Hi,
I've noticed that the web interface can be really slow to bring up the
git log of individual files/directories. It's not so noticable on small
repos, but for example, on this repo/directory [1] I measured it with a
stopwatch a few times and it takes ~40 seconds for the log to appear.
Viewing the entire log for a branch is as fast as expected. As is
viewing the log for a directory where there are enough entries for it to
split it into multiple pages [2].
Is it perhaps waiting until there's a pageful of log entries or the
entire log has been traversed (whichever comes first) before displaying
any results?
- Oskari
[1]: https://git.sr.ht/~xxc3nsoredxx/portage/tree/master/item/.builds
[2]: https://git.sr.ht/~xxc3nsoredxx/portage/tree/master/item/bin
On Sat, Jul 15, 2023 at 14:04:24 +0200, Drew DeVault wrote:
> This is just a matter of this git operation being expensive. It's slow
> when you run git on localhost, too.
Fair enough.
I suppose something like GitHub is able to precompute/cache results like
that which makes it much faster. Or maybe it's javascript trickery to
make it look faster by continuously feeding data. Maybe a bit of both.
I'll take "usable in links(1)" over "bogged down by javascript" any day
though ;)
- Oskari
On Sun, Jul 16, 2023, at 00:54, Oskari Pirhonen wrote:
> On Sat, Jul 15, 2023 at 14:04:24 +0200, Drew DeVault wrote:
>> This is just a matter of this git operation being expensive. It's slow
>> when you run git on localhost, too.
>
> Fair enough.
>
> I suppose something like GitHub is able to precompute/cache results like
> that which makes it much faster. Or maybe it's javascript trickery to
> make it look faster by continuously feeding data. Maybe a bit of both.
They cache. The reason Git's slow here is that it doesn't store what files are changed in a given commit, so you have to repeatedly load a commit, check whether the file was modified by loading all intermediate trees and then comparing shas, noting the history if it's different, and then repeating for any parent commits, until the file finally isn't in the history. There are tons of no-ops in that sequence, and lots of unpredictable disk seeks and disk reads.

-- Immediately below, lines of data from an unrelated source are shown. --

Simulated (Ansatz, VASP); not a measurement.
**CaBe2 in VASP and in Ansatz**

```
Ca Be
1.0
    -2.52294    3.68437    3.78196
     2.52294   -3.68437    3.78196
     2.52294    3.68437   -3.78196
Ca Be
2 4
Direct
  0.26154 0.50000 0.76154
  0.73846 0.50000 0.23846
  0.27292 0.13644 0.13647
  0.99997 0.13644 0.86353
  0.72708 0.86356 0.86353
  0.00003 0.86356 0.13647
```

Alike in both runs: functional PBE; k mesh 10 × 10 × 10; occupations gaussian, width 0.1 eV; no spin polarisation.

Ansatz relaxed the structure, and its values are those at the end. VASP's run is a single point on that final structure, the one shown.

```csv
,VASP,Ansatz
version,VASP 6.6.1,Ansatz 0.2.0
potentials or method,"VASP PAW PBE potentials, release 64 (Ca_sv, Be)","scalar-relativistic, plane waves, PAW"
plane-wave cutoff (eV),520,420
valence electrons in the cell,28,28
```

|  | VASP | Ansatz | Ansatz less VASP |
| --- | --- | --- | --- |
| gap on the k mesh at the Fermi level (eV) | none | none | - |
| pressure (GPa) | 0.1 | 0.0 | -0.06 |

What e.g. Kiln used to do was just log, during push, what files were touched by what commit, and then generate the file history via database query (rather than Git). GitHub does something similar. There's definitely nuance to this (file history is head-specific, force pushes can *delete* history, etc.), but it's tractable, fairly straightforward, and worth it if you're dealing with large repos or lots of file history views (especially if you want to have quick access to blame, which otherwise is everything I just said, *plus* repeated diff checks).
I'm not volunteering to do any of that, but there are pretty big wins to that approach if someone is motivated, and it's the reason your GitHub experience is so much faster. No JavaScript trickery; just plain old caching.